In the wake of the report by Special Prosecutor Robert Mueller, the partisan ship the U.S.S. Crapaduck is sailing in shark-infested waters and it’s all hands on deck, line up and walk the plank hand-in-hand singing “We Shall Overcome Because There Was No Collusion or Obstruction.”
The result of the long-awaited report made the Trump Administration giddy for the time being but the course this coarse administration will now follow is destined to be chaos-squared. You know, like what we have witnessed for the past 27 months…only this chaos will be more chaotic, if that is possible.
First, if you think that Mueller and his team of investigative lawyers and technocrats, by not bringing further indictments against Trump associates and/or family members, is wiping his hands of the investigation, you are mistaken. If there is a person in government smarter, more organized and clear of mind in regard to a mission that Mueller…well, I will wait while you ponder just whom that might be.
Knowing the pardon power of a sitting president, Mueller handed off more information, more reams of investigative paperwork and recorded interviews to various state and district prosecutors (Southern and Northern Districts of New York, Washington, D.C., and Florida) than the New York Times runs in a Sunday issue. A president’s pardon power only applies to federal charges; get charged by state prosecutors and you are on your own.

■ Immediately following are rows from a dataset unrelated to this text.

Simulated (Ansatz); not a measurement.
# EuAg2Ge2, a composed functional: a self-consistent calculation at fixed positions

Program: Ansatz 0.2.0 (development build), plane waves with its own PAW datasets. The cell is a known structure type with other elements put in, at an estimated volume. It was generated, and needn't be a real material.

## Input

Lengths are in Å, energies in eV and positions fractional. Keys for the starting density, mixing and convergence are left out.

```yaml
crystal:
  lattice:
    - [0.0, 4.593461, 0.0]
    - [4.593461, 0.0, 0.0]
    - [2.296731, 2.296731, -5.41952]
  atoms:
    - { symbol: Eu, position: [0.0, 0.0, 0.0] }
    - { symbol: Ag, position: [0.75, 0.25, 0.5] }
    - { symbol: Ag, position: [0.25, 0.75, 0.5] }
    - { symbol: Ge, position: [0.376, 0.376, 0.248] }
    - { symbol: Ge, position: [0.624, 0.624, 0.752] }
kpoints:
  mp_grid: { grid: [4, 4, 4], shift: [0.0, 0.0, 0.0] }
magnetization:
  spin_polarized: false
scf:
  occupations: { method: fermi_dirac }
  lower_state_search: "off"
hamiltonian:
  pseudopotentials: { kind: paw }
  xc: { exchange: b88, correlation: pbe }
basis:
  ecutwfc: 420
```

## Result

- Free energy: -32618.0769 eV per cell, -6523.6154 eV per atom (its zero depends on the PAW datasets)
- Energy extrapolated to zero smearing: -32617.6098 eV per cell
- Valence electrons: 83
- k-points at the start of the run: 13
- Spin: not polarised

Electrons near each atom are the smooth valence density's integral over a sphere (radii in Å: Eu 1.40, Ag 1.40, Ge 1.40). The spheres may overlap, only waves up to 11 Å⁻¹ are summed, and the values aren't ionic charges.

The report and the initial sippy-cup summary from Attorney General William Barr did create an initial Happyness Culture in Trump supporters and at Fox News. But even some Fox commentators spit up some of the Trump wine-flavored Koolaid and acknowledged the president and others are not yet out of legal troubles.
The House set one tone of bipartisanship by voting 410-0 (20 members did not vote) to have Barr release the entire report. In the Senate, Lindsey Graham killed a similar vote by requesting the FBI release information about the investigation into the Hillary Clinton campaign.
(Uhhh, Sen. Graham, Hillary Clinton lost the election; your side won. Your
party investigated Clinton when she was secretary of state multiple times for
multiple reasons and never laid a hob-nailed boot on her. Give it up, already!
Clinton is a dead horse and you are still beating it to distract from the
current administration issues. Stick with the issue at hand…the Mueller report
and should it be made public or not.)
I am amazed that after the Democrats rolled up the House countin the midterm election that Republicans started pleading with them to work on bipartisan issues. These are the same Republicans who, for the past eight years or more have told congressional Democrats to pound sand and “let the big dogs eat.”
Now the food is in the other bowl in the House and Republicans in the lower chamber are feeling neglected and brow-beaten.
It would behoove every member of Congress to remember the lessons of the last few years: Be careful how you behave when you are in power because when you lose the majority (and you will at some point), expect to be treated like you treated those in the minority when you were big hog at the trough.
It’s not the way our government is supposed to work, but dysfunction breeds dysfunction and everyone suffers, especially the people for whom the elected officials are supposed to be working.